The warranty on improvements to common areas not completed at that time shall
begin with the completion of the improvement or with its availability for use
by lot owners, whichever occurs later. The warranty extends for a period of
one year.
(4) Suit for enforcement of the warranty on improvements to the common areas
may be brought by either the homeowners association or by an individual lot
owner.
(b) Notice of a defect shall be given within the warranty period and suit for
enforcement of the warranty shall be brought within one year of the expiration
of the warranty period.
(c) Warranties shall not apply to defects caused through abuse or failure to
perform maintenance by a lot owner or the homeowners association.

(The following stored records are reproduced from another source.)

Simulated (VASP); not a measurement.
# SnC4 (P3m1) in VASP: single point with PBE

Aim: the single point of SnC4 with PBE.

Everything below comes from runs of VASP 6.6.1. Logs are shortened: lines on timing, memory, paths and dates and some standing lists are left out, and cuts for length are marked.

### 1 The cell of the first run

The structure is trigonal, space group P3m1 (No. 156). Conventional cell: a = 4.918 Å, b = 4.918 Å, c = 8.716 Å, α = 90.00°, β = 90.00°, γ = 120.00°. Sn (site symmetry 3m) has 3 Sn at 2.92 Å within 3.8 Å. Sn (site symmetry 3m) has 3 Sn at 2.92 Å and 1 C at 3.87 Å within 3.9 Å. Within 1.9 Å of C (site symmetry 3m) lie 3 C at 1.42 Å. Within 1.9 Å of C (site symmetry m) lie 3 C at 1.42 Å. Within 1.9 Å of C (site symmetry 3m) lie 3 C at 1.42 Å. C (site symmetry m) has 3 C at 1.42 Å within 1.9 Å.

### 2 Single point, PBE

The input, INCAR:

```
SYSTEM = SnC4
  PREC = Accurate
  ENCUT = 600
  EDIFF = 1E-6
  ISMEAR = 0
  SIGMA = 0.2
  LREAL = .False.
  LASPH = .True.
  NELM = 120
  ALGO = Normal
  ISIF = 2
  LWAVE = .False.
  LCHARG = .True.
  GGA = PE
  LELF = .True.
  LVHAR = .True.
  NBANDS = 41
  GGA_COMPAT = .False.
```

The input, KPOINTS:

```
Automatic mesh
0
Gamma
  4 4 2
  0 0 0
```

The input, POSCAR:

§ 11B-111. Meetings of homeowners association or its governing body
Except as provided in this title, and notwithstanding anything contained in
any of the documents of the homeowners association:
(1) Subject to the provisions of paragraph (4) of this section, all meetings
of the homeowners association, including meetings of the board of directors or
other governing body of the homeowners association or a committee of the
homeowners association, shall be open to all members of the homeowners
association or their agents;
(2) All members of the homeowners association shall be given reasonable notice
of all regularly scheduled open meetings of the homeowners association;
(3) (i) This paragraph does not apply to any meeting of a governing body that
occurs at any time before the lot owners, other than the developer, have a
majority of votes in the homeowners association, as provided in the
declaration;
(ii) Subject to subparagraph (iii) of this paragraph and to reasonable rules
adopted by a governing body, a governing body shall provide a designated
period of time during a meeting to allow lot owners an opportunity to comment
on any matter relating to the homeowners association;
(iii) During a meeting at which the agenda is limited to specific topics or at
a special meeting, the lot owners' comments may be limited to the topics
listed on the meeting agenda; and
(iv) The governing body shall convene at least one meeting each year at which
the agenda is open to any matter relating to the homeowners association;
(4) A meeting of the board of directors or other governing body of the
homeowners association or a committee of the homeowners association may be
held in closed session only for the following purposes:
(i) Discussion of matters pertaining to employees and personnel;
(ii) Protection of the privacy or reputation of individuals in matters not
related to the homeowners association's business;
(iii) Consultation with legal counsel;
(iv) Consultation with staff personnel, consultants, attorneys, or other
persons in connection with pending or potential litigation;
(v) Investigative proceedings concerning possible or actual criminal
misconduct;
(vi) Consideration of the terms or conditions of a business transaction in the
negotiation stage if the disclosure could adversely affect the economic
interests of the homeowners association;
(vii) Compliance with a specific constitutional, statutory, or judicially
imposed requirement protecting particular proceedings or matters from public
disclosure; or
(viii) On an individually recorded affirmative vote of two-thirds of the board
or committee members present, some other exceptional reason so compelling as
to override the general public policy in favor of open meetings; and
(5) If a meeting is held in closed session under paragraph (4) of this
section:
(i) An action may not be taken and a matter may not be discussed if it is not
permitted by paragraph (4) of this section; and
(ii) A statement of the time, place, and purpose of a closed meeting, the
record of the vote of each board or committee member by which the meeting was
closed, and the authority under this section for closing a meeting shall be
included in the minutes of the next meeting of the board of directors or the
committee of the homeowners association.
§ 11B-111.1. Family day care homes
(a) (1) In this section, the following words have the meanings indicated.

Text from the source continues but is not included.